U.S. retail sales declined in May as surges in energy and food prices forced consumers to reduce their spending on vehicles and other discretionary items. With inflation running hot, sales plunged on an inflation-adjusted basis, paring most of April’s gains.
That implies more headwinds to consumer spending in the second quarter. But it won’t be the Federal Reserve’s top concern as it focuses on reducing inflation, starting with a 75 basis-point rate hike announced Wednesday.
Retail sales dropped by 0.3% in May, a decline from a downwardly revised 0.7% increase in April, the U.S. Census Bureau reported on Wednesday. Our estimate pointed to a decline of 1.0% in sales after adjusting for inflation.
Note that data on retail sales mostly represents spending on goods, which has been declining on an inflation-adjusted basis since April of last year.
In fact, slowing goods spending or even outright declines could be welcome for the Fed as goods inflation has contributed about 20% to the headline year-over-year inflation figure.

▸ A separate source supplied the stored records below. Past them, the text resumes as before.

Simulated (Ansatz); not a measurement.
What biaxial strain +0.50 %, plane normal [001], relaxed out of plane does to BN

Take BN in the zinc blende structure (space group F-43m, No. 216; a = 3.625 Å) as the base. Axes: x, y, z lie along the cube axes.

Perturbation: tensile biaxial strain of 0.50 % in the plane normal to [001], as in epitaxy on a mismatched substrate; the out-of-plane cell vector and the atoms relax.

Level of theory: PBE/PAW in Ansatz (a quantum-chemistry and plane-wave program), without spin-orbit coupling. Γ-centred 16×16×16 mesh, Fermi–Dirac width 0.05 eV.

We expect sales to drop further in June as gasoline prices continue to rise and consumer sentiment drops to a record low.
The data
Spending on vehicles led the decline, down by a sharp 3.5% on the month as prices increased by 1.4%, according to consumer price index data last week. That suggests an even sharper drop in sales volume for vehicles in May. Vehicle sales account for a third of total retail sales—the largest component.
Gasoline prices reached a new high in May, rising by 4.0% on the month. Spending at grocery stores rose by 1.2% from a month earlier, mostly because of higher food prices.
As a result, the share of sales at gas stations and food stores rose for the third time in four months, to 21.5%, after a brief decline in April. That means less spending on discretionary items because of persistent inflation.
The control group—which excludes vehicles, food stores, gasoline and building materials—was flat on the month, not enough to offset the monthly price gains. Last month’s data was revised downwardly to an increase of only 0.5%. The control group feeds into the quarterly calculation of gross domestic product. The drop wiped away gains in April, implying declines in the goods-spending component of GDP in the second quarter.
Sales from online retail stores dropped by 1.0% in May while electronics and furniture sales also dropped by 1.3% and 0.9%, respectively.